John A. Di Scipio, Appellant, v Anne Z. Sullivan, as Administrator of the Estate of Gail A. Sullivan, Deceased, Respondent.

—[*1] Pemberton & Briggs, Schenectady (Paul Briggs of counsel), for appellant.

Curtis & Leibell, P.C., Carmel (Michael P. Mansion, Albany, of counsel), for respondent.

Lahtinen, J. Appeal from an order of the Supreme Court (Williams, J.), entered September 28, 2009 in Saratoga County, which, among other things, granted defendant's motion to vacate judgments previously filed against her.

Plaintiff and Gail A. Sullivan (hereinafter decedent) entered into a contract for the sale of real property, for which decedent proffered a down payment in the amount of $99,900. Decedent died shortly before the scheduled closing and the transaction was never consummated. Thereafter, this Court affirmed an order of Supreme Court, entered in June 2005, finding that defendant, as administrator of decedent's estate, had breached the contract and plaintiff was entitled to retain the down payment as damages (Di Scipio v Sullivan, 30 AD3d 660 [2006]). In August 2005, plaintiff entered the $99,900 judgment at issue in Saratoga County. Finally, in July 2008, the escrow agent, who was also plaintiff's real estate agent, released the down payment to plaintiff. Thereafter, defendant moved to have the judgments against her vacated, which plaintiff opposed, seeking more than $26,000 from defendant for postjudgment interest alleged to have accrued. Supreme Court granted defendant's motion vacating the judgments and found that plaintiff was not entitled to interest on the $99,900 judgment. Plaintiff now appeals.

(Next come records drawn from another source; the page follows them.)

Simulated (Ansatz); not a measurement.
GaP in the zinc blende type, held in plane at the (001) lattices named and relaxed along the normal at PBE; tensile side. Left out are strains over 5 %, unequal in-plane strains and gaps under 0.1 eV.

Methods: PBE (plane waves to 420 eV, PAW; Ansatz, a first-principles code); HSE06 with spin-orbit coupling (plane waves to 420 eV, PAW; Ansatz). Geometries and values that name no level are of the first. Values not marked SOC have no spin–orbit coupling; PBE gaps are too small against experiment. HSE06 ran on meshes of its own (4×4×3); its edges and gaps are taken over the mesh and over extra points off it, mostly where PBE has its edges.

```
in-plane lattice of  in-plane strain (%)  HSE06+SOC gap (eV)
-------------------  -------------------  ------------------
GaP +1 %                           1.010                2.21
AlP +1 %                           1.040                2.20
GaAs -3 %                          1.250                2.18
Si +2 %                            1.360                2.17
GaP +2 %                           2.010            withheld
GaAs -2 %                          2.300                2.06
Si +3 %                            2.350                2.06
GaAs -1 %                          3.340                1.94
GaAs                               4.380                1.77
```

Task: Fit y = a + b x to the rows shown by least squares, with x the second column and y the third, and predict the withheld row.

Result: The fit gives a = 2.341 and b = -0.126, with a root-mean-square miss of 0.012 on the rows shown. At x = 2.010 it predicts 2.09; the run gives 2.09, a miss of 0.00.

We affirm. Under the particular facts of this case, we find that plaintiff was not entitled [*2]to interest on the $99,900 judgment. We note that, in the ordinary course, the purpose of an interest award is to indemnify a successful plaintiff for the cost of the defendant having had the use of the plaintiff's money for a specified period (see Matter of Aurecchione v New York State Div. of Human Rights, 98 NY2d 21, 27 [2002]; Love v State of New York, 78 NY2d 540, 544 [1991]; Matter of New York State Correctional Officers & Police Benevolent Assn., Inc. [State of New York], 49 AD3d 1074, 1075 [2008], lv denied 11 NY3d 701 [2008]; Van Nostrand v Froehlich, 44 AD3d 54, 57 [2007], appeal dismissed 10 NY3d 837 [2008]). Here, the amount due plaintiff was held in escrow by plaintiff's real estate agent and was not available for use by defendant or decedent's estate. Notably, it appears from the record that plaintiff waited until March 2008 to request that the escrow agent release the funds. While the agent initially declined to release the funds due to a dispute regarding outstanding commissions, the funds were released to plaintiff in July 2008 with no further action being needed on the part of defendant. Under these circumstances, we cannot say that Supreme Court erred in holding that defendant was not liable for postjudgment interest on the $99,900 judgment.

Spain, J.P., Kavanagh, Stein and Garry, JJ., concur. Ordered that the order is affirmed, with costs.